Keep DAA! (was Re: 8086 bugs)

Jim Battle frustum at pacbell.net
Sat Dec 10 01:51:28 CST 2005


J.C. Wren wrote:

> Noooooo........!  DAA has a very useful function.
> 
>    AND AL,00fh
>    ADD AL,090h
>    DAA
>    ADC AL,040h
>    DAA
>    RET
> 
> Now, what's it do?
>      --jc

Chuck Guzis already posted that one yesterday towards the start of this (sub)thread:
> It's still there--and is one of the reasons this little tibit still works
> to convert a 4-bit binary value to ASCII hex:
>        
>         and   al,15
>         add   al,90h
>         daa
>         adc   al,40h
>         daa

Miraculously I've been able to avoid learning the x86 instruction set, but that 
is probably 8 bytes (the same sequence would be on an 8080 or z80).

But you can do z80 code like:

	add  a,'0'
	cpi  '9' + 1
	jr   n,foo
	add  a,'a'-'0'
foo:

which is also 8 bytes.  yeah, there is a branch in it, and it doesn't have the 
coolness associated with the tricky way, but it is clearer, probably runs at 
about the same speed.

So you can't really justify DAA using this example.  DAA was for doing BCD math; 
and that is the start and end of the justification.
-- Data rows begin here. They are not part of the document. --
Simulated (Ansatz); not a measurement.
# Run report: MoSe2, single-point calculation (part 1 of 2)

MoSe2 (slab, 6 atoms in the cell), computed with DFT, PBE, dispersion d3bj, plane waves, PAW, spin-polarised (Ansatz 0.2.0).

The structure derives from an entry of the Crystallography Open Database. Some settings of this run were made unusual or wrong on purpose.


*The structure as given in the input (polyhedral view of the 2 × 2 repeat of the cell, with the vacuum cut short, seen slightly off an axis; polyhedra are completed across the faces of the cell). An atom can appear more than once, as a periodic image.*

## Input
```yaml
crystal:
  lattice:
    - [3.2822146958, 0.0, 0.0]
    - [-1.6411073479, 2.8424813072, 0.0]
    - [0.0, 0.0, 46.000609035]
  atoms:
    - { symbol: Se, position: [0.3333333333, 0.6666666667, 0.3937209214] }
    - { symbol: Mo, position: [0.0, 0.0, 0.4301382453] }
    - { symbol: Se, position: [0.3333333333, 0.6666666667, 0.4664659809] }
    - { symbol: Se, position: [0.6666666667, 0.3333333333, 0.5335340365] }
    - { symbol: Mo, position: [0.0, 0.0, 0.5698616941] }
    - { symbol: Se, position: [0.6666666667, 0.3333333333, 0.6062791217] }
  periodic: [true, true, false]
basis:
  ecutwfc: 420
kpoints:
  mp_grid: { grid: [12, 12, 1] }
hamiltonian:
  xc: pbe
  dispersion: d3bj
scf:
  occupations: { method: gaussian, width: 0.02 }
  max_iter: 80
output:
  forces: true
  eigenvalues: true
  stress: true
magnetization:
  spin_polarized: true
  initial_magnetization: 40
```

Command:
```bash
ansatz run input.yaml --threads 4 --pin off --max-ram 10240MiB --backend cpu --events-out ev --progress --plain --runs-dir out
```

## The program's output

I know that the TI CC-40 and TI-74 calculators (and I'm sure there are others) 
used base 100 arithmetic -- two digits per byte like bcd, but in some ways more 
straightforward.  When they normalized their mantissa there was two digit 
granularity.

One thing a bit puzzling is rather than using the msb of one of the mantissa 
bytes to indicate the sign (since a byte holds on only 0-99, the msb is free), 
instead they indicate such by 1's complementing the first mantissa byte.  I'm 
sure there is a reason why for their given instruction set this is superior 
(test msb and clear it before preforming mantissa operation would seem simpler 
than test msb and conditionally complement, but whatever).